Location: Baltimore Harbor East Metro Station, Baltimore, MD
Description: Metamorphosis features a suspended, undulating cloud of lenticular-like glass tiles. Each presents a dynamically changing image of a fluttering Baltimore Checkerspot Butterfly, applied to a two-sided glass surface using a lenticular technique with digital ceramic ink. As commuters move around the sculpture, up and down the escalators, the custom slides create the movement of a large group of migrating butterflies.
The Baltimore Checkerspot Butterfly is a rich symbol of Baltimore as a city of transformation, connecting past, present, and future. The work evokes the rebirth of the Harbor East neighborhood, transforming from its industrial past to become a vibrant, contemporary urban epicenter. Since 1973, the Baltimore Checkerspot Butterfly has been an official symbol of the State of Maryland.
Metamorphosis shifts the way people interact both with each other and the community as a whole, by engaging visitors as active participants in the work itself. The migration of butterflies represents the idea of a natural rhythm evoking the pulse of the city as commuters use the Red Line for their daily travel. Every day, as visitors come and go through the Red Line, they witness a continual migration of the Checkerspot Butterfly, connected to the rhythm of their own daily lives.
The artwork also gestures towards our interconnectedness with the natural world. The beloved Baltimore Checkerspot Butterfly is now in danger of extinction in Maryland. While this species was once common in the region, it has experienced significant declines in recent years. Similarly, Baltimore’s public life and common spaces requires care and responsibility to remain vibrant for future generations.

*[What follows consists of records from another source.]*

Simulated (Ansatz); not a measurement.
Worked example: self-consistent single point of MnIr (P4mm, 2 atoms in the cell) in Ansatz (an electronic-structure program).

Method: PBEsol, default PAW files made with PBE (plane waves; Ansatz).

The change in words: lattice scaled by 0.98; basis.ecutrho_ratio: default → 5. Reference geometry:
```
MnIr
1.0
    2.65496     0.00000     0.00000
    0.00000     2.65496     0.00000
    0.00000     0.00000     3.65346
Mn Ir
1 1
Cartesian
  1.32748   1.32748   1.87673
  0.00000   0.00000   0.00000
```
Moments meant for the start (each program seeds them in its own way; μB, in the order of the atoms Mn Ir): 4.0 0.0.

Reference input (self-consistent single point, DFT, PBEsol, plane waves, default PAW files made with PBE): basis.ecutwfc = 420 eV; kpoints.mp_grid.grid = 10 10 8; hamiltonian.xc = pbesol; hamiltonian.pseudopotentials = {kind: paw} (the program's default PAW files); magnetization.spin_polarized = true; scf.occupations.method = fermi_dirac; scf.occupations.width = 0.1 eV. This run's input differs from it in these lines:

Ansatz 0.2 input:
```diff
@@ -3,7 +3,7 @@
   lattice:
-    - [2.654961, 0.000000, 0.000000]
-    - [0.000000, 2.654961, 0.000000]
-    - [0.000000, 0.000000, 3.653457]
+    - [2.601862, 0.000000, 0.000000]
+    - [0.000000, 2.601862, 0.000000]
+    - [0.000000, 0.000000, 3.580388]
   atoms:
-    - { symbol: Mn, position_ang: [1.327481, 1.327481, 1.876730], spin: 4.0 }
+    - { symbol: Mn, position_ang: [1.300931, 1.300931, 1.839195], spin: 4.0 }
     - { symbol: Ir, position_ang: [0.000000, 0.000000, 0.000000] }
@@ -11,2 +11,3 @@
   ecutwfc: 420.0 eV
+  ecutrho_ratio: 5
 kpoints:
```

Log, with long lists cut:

The effect of a fluttering Checkerspot Butterfly is created using a digital ceramic ink printing process where each tile image is comprised of three images of a butterfly in motion that are interlaced digitally into thin strips - the outer glass tiles have etched lines the help create the illusion. As people move by the tiles, the ethched lines obscure parts of the image, so that the brain sees for a fleeting instance only one, then the second, and then the third and then the first one again. What the brain perceives is interpreted as motion. The ceramic ink used provides forever-lasting, vivid colors that are fused into the glass for outstanding durability even in extreme conditions. Ceramic inks offer unmatched resistance to scratching, UV light, and harsh weather. This approach provides an interactive, dynamically changing artwork that requires no maintenance, technology, and power requirements.